The Miliband camp can easily spin today’s YouGov poll, which Pete blogged earlier, showing that the Tory lead holds steady with Miliband as leader. They can say with some justification that the public has seen Brown doing the job and decided that he’s not up to it while they might warm to Miliband once they get to know him. More challenging for the nascent Miliband leadership bid is Labour’s electoral math.
If Miliband has set in chain a series of events that leads to Brown’s departure, then there will be a leadership contest. Huge chunks of the Labour party will not accept a Miliband coronation. At the moment, the talk is of a unity candidate—representing the left and the centre of the Labour party—challenging Miliband.
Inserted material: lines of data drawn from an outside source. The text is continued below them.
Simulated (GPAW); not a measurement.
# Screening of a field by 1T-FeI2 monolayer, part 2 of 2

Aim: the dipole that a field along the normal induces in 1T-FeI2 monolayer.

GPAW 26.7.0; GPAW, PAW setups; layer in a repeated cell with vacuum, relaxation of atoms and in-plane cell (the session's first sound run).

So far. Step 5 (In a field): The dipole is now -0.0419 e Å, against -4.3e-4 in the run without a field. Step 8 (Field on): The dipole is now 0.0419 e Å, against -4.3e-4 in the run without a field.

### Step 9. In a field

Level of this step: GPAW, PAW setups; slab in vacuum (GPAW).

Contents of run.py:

Labour elects its leader via an electoral college with a third of the vote going to MPs and MEPs, a third to party members and a third to the Unions. The first preference votes from the 2007 deputy leadership election give us a rough idea of where the ideological balance of power lies:
Benn—16.41%
Blears—11.76%
Cruddas—19.39%
Hain—15.32%
Harman—18.93%
Johnson—18.16%
If you consider that—in crude terms—Blears was the Blairite candidate, the Cruddas and Hain vote represents the left’s voting strength, Benn was the unity candidate and that Johnson and Harman represented the centre-right and centre-left of the party you see what a mountain Miliband has to climb. One Labour number-cruncher said to me yesterday that he couldn’t see Miliband getting more than 45 percent of the vote from the MPs and MEPs, 40 percent from the members and 20 percent from the Unions. Indeed, it is hard to see how Miliband wins in a two-candidate race without the other candidate imploding.